Reference:
L. Busoniu,
B. De Schutter,
R. Babuska, and
D. Ernst,
"Using prior knowledge to accelerate online least-squares policy
iteration," Proceedings of the 2010 IEEE International Conference
on Automation, Quality and Testing, Robotics (AQTR 2010),
Cluj-Napoca, Romania, 6 pp., May 2010. Paper A-S2-1/3005.
Abstract:
Reinforcement learning (RL) is a promising paradigm for learning
optimal control. Although RL is generally envisioned as working
without any prior knowledge about the system, such knowledge is often
available and can be exploited to great advantage. In this paper, we
consider prior knowledge about the monotonicity of the control policy
with respect to the system states, and we introduce an approach that
exploits this type of prior knowledge to accelerate a state-of-the-art
RL algorithm called online least-squares policy iteration (LSPI).

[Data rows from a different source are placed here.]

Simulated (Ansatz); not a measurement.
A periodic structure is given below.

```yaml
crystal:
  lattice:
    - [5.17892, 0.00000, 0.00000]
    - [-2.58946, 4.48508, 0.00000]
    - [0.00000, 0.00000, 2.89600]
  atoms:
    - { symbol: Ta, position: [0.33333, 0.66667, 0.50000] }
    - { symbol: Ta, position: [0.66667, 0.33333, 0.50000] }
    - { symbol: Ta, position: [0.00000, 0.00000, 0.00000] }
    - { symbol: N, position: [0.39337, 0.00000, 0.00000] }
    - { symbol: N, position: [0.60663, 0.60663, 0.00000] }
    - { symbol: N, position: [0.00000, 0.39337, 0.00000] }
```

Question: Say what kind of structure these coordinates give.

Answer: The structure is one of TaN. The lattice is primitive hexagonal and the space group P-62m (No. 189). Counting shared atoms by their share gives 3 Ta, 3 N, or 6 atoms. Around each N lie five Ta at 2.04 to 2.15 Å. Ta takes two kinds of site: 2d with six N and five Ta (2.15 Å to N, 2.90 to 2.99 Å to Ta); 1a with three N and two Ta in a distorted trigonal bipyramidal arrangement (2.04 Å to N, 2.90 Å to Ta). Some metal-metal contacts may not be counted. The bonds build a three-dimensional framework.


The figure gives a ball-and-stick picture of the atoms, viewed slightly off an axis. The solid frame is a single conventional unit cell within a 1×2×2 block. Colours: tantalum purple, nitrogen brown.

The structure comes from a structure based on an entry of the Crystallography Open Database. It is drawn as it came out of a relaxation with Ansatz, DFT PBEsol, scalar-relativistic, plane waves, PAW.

Monotonic policies are appropriate for important classes of systems
appearing in control applications. LSPI is a data-efficient RL
algorithm that we previously extended to online learning, but that did
not provide until now a way to use prior knowledge about the policy.
In an empirical evaluation, online LSPI with prior knowledge learns
much faster and more reliably than the original online LSPI.